In the light of last week’s Boston Marathon bombing, the issue of homeland security laws may seem more relevant than ever.
That is why Thomas M. Cooley Law School has announced it will launch a new Homeland and National Security LL.M. program in September. The new master’s degree program has approval from the Higher Learning Commission after the American Bar Association acquiesced in the program earlier this year.
“It’s going to be extremely current. I think the events of April 15 in Boston suggest we can’t declare victory on terrorism and just assume it’s over and nothing will happen again,” said Brig. Gen. Michael McDaniel, a full-time faculty member at Cooley who has been developing the program. “It’s going to be a continuous threat to the U.S., and we need to have some members of the law enforcement who are prepared for this.”

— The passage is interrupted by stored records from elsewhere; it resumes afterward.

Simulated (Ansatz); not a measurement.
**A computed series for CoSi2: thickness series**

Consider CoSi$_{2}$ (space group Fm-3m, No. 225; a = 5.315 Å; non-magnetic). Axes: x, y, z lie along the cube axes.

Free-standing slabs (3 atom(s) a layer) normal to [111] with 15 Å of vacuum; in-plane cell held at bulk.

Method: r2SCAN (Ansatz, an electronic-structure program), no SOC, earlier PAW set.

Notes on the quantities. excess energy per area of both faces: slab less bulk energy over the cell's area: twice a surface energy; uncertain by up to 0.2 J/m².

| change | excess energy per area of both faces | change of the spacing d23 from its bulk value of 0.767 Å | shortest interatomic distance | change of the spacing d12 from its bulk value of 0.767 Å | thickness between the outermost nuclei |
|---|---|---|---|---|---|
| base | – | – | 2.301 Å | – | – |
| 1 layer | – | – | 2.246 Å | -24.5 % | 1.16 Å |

The 24-credit program will have four required classes totaling 12 credits: Homeland Security Law I and II, and National Security Law I and II. Thirteen elective classes also will be available, including Constitutional Issues in Homeland Security Law Seminar, Cybercrimes, E-Commerce, Externship, HNS Law Review, Intelligence Law and Privacy, Military Operations Law and Physical Security of Critical Infrastructure and Risk Management.
The program, which is looking to hire adjunct professors and one full-time professor, is open to anyone with a law degree, although Cooley students on scholarships will continue receiving that discount if they pursue this master’s program, McDaniel said.
“We’ve made it affordable,” he said. “Our tuition rate is roughly two-thirds of any other school for the LL.M.”
McDaniel has served as the deputy assistant secretary for Homeland Defense Strategy, Prevention and Mission Assurance and as Homeland Security advisor to former Michigan governor Jennifer Granholm. He also served as the assistant adjutant general for Homeland Security for the Michigan National Guard.
Those who take the program will receive practical knowledge, he said, and it will be excellent for enhancing a career in the military or public office.
“We didn’t really think about homeland security until after September 11, 2001, and homeland security laws have risen since,” he said. “It became clear to me that there was a recognition of a separate discipline of homeland security in the law, and therefore, there should be a structure for learning in it the law. That’s what I’ve tried to create.”
In the wake of the Boston bombings, McDaniel has been a media guest expert on the topic of homeland security. The new program, he said, is more relevant than ever, especially for issues like the national debate regarding whether or not bombing suspect Dzhokhar Tsarnaev should have immediately been read his Miranda rights.
It is questions like these that students in the program will be able to find ethical and legal answers to, he said.
“The idea is that if there is an imminent threat to the public safety, you can question someone without having to Mirandize them. This is very rare, but the courts are willing to accept that as long as it is limited in terms of time and geography, that they will (allow) questioning by law enforcement for only the time it takes to check the public safety.”